How to Convert YAML data To SQL in Python

In this tutorial, you’ll learn how to convert YAML data to SQL using Python.

You’ll learn how to handle various YAML structures, from simple key-value pairs to complex nested data.

Table of Contents hide

1 Basic YAML to SQL Insert
2 Handle Nested YAML
3 Process YAML Anchors and Aliases
4 Insert YAML Sequence Data

Basic YAML to SQL Insert

To start, read a simple YAML file and insert its data into a SQL table.

import yaml
import sqlite3
yaml_data = """
employees:
  - name: Ahmed
    age: 30
    department: Engineering
  - name: Fatima
    age: 28
    department: Marketing
"""
data = yaml.safe_load(yaml_data)
conn = sqlite3.connect(':memory:')
cursor = conn.cursor()
cursor.execute('''
    CREATE TABLE employees (
        id INTEGER PRIMARY KEY AUTOINCREMENT,
        name TEXT,
        age INTEGER,
        department TEXT
    )
''')
for emp in data['employees']:
    cursor.execute('''
        INSERT INTO employees (name, age, department)
        VALUES (?, ?, ?)
    ''', (emp['name'], emp['age'], emp['department']))
cursor.execute('SELECT * FROM employees')
rows = cursor.fetchall()
print(rows)

Output:

[(1, 'Ahmed', 30, 'Engineering'), (2, 'Fatima', 28, 'Marketing')]

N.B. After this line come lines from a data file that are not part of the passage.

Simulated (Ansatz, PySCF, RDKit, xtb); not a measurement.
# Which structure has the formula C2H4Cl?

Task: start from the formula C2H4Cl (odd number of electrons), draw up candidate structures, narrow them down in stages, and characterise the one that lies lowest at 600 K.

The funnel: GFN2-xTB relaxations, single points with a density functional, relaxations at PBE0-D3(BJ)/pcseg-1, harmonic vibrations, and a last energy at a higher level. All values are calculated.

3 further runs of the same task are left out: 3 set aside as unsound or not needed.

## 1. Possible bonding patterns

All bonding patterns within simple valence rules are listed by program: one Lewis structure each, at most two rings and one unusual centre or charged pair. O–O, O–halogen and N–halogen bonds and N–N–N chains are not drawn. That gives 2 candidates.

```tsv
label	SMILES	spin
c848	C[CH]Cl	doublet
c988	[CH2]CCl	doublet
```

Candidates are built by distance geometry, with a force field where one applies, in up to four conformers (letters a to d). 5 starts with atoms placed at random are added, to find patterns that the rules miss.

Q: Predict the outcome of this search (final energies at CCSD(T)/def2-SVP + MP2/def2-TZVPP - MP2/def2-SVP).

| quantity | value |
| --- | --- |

This code reads the YAML data containing a list of employees, creates an in-memory SQLite database, defines an employees table, and inserts each employee into the table.

Finally, you fetch and print all rows from the table.

Handle Nested YAML

To handle nested YAML data and convert it into multiple related SQL tables, parse the nested structures and maintain parent-child relationships.

import yaml
import sqlite3
yaml_data = """
departments:
  - name: Engineering
    employees:
      - name: Ahmed
        age: 30
      - name: Mona
        age: 25
  - name: Marketing
    employees:
      - name: Fatima
        age: 28
      - name: Karim
        age: 32
"""
data = yaml.safe_load(yaml_data)
conn = sqlite3.connect(':memory:')
cursor = conn.cursor()
cursor.execute('''
    CREATE TABLE departments (
        id INTEGER PRIMARY KEY AUTOINCREMENT,
        name TEXT
    )
''')
cursor.execute('''
    CREATE TABLE employees (
        id INTEGER PRIMARY KEY AUTOINCREMENT,
        name TEXT,
        age INTEGER,
        department_id INTEGER,
        FOREIGN KEY(department_id) REFERENCES departments(id)
    )
''')
for dept in data['departments']:
    # Insert department
    cursor.execute('INSERT INTO departments (name) VALUES (?)', (dept['name'],))
    department_id = cursor.lastrowid

    # Insert employees for this department
    for emp in dept['employees']:
        cursor.execute('''
            INSERT INTO employees (name, age, department_id)
            VALUES (?, ?, ?)
        ''', (emp['name'], emp['age'], department_id))

cursor.execute('''
    SELECT employees.name, employees.age, departments.name
    FROM employees JOIN departments ON employees.department_id = departments.id
''')
rows = cursor.fetchall()
for row in rows:
    print(row)

Output:

('Ahmed', 30, 'Engineering')
('Mona', 25, 'Engineering')
('Fatima', 28, 'Marketing')
('Karim', 32, 'Marketing')

After parsing the nested YAML data, we insert each department into the departments table and each employee into the employees table.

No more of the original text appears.